In just over a month, a new class of college freshman will start a new chapter of their lives. For many, this will be the first real opportunity to live away from home, and adult expectations will likely be thrust upon them. This includes the responsibility of making good decisions about sex and consent.
On some college campuses, administrators have even gone so far as to require new students to take classes on consent. This post will highlight one school’s efforts and answer the question of whether other schools should follow. To that end, colleges and student groups have initiated discussions and distributed literature about the signs of and importance of mutual consent.
Incoming students at the University of Southern California (USC) must complete an online course as part of the school’s Title IX training before registering for classes. The course covers different, yet protective ways, to ask a person if they are interested in having sex. More importantly, it teaches students how to recognize signs of consent if verbal consent is not given. It also details physical cues of non-consent, such as a person crossing their arms or legs, not responding to verbal questions.
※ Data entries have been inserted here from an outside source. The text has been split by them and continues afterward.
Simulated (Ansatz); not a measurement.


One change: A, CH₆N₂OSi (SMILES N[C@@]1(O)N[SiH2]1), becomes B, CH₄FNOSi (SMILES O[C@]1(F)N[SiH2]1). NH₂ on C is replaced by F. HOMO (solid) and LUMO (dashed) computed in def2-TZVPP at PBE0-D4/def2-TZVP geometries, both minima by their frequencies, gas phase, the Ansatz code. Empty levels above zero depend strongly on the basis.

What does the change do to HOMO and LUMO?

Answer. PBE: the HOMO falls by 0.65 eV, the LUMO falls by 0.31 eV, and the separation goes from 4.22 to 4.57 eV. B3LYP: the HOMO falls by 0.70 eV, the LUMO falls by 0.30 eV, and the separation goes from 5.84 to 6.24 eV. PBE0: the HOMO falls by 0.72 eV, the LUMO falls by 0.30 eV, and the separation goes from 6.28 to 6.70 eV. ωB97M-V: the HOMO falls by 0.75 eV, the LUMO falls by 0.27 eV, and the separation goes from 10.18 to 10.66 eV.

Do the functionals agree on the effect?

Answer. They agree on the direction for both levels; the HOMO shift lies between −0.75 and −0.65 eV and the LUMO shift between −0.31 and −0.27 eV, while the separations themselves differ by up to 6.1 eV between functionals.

So while administrators have good intentions with these classes, should they actually be required? Some students may not be comfortable taking them; especially if they are asked to be detailed about their sexual histories. After all, some may be just learning about themselves and may not feel like it is appropriate to condition enrollment on taking such a class. (USC has since retracted this requirement).
Nevertheless, the question of consent is important enough that such classes, while uncomfortable, may be helpful in avoiding potential criminal charges or school discipline.